Electronic – Variable PWM for a PIC18F4550

One way to vary the duty cycle would be to remove R1 and connect a potentiometer track between V- and V+ with the wiper connected to R2/non-inverting input of the comparator. With the pot at mid position you will get 50% duty cycle but this will only be very roughly linear for small changes in position of the pot. Also, the frequency will reduce as you move the pot either side of mid-position.

Note that if you want single supply (5V) operation with the original circuit as shown, R1 would have to be returned to 2.5V rather than 0V.

I know it's a bit late, but I've just got this sabe doubt. After looking around, I've come across this Microchip Doc that shows some examples.

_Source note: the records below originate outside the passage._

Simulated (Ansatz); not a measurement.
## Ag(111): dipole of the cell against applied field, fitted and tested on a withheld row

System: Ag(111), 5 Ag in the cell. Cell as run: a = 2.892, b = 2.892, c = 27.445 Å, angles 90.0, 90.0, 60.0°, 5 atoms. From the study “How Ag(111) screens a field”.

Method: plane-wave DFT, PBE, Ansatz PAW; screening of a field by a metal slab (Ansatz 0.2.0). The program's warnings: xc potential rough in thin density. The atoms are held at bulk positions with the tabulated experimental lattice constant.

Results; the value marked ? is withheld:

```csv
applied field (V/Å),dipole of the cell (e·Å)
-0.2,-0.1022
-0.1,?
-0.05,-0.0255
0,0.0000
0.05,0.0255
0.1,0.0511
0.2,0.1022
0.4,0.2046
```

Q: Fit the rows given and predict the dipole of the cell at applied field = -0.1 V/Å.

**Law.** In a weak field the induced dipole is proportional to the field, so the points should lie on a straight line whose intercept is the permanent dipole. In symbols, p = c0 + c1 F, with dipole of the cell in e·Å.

First, we calculate \$\text{PR2}\$. From this formula,

$$ F_\text{PWM} = \dfrac{1}{(\text{PR2} + 1) \times 4 \times T_\text{OSC} \times \text{T2CKPS}} $$

we get

$$ \text{PR2} = \dfrac{1}{F_\text{PWM} \times 4 \times T_\text{OSC} \times \text{T2CKPS}} - 1 $$

where \$T_\text{OSC} = 1/F_\text{OSC}\$, and \$\text{T2CKPS}\$ is the Timer2 prescaler value (1, 4 or 16).

Therefore, if we want \$F_\text{PWM} = 20\text{kHz}\$, and choosing \$\text{T2CKPS} = 1\$, we get \$\text{PR2} = 249\$. We should choose higher values for \$\text{T2CKPS}\$ only if \$\text{PR2}\$ exceeds 8 bits (\$\text{PR2} \gt 255\$) for the given prescale.

Now we calculate the max PWM resolution for the given frequency:

$$ \text{max PWM resolution} = \log_2(\;\dfrac{F_\text{OSC}}{F_\text{PWM}}\;) $$

That gives us \$9.9658\$ bits (I know, it sounds weird, but we'll use it like that later).

Now, let's calculate the PWM duty cycle. It is specified by the 10-bit value \$\text{CCPRxL:DCxB1:DCxB0}\$, that is, \$\text{CCPRxL}\$ bits as the most significant part, and \$\text{DCxB1}\$ and \$\text{DCxB0}\$ (bits 5 and 4 of \$\text{CCPxCON}\$) the least significant bits. Let's call this value \$\text{DCxB9:DCxB0}\$, or simply \$\text{DCx}\$. (x is the CCP number)

In our case, since we have a max PWM resolution of \$9.9658\$ bits, the PWM duty cycle (that is, the value of \$\text{DCx}\$) must be a value between \$0\$ and \$2^{9.9658} - 1 = 999\$. So, if we want a duty cycle of 50%, \$\text{DCx} = 0.5 \times 999 = 499.5 \approx 500\$.

The formula given on the datasheet (also on the linked doc),

$$\text{duty cycle} = \text{DCx} \times T_\text{OSC} \times \text{T2CKPS}$$

gives us the pulse duration, in seconds. In our case, it's equal to \$25\text{ns}\$. Since \$T_\text{PWM} = 50\text{ns}\$, it's obvious that we have a 50% duty cycle.

That said, to calculate DCx in terms of duty cycle as \$r \in [0,1]\$, we do:

$$ \text{DCx} = \dfrac{r \times T_\text{PWM}}{T_\text{OSC} \times \text{T2CKPS}} = \dfrac{r \times F_\text{OSC}}{F_\text{PWM} \times \text{T2CKPS}} $$

Answering your other questions:

2) The resolution of your PWM pulse with period \$T_\text{PWM}\$ is

$$ \dfrac{T_\text{PWM}}{2^\text{max PWM res}} $$

3) Because CCPRxL, along with DCxB1 and DCxB0, determine the pulse duration. Setting CCPRxL with a higher value than \$2^\text{max PWM res} - 1\$ means a pulse duration higher than the PWM period, and therefore you'll get a flat \$V_{DD}\$ signal.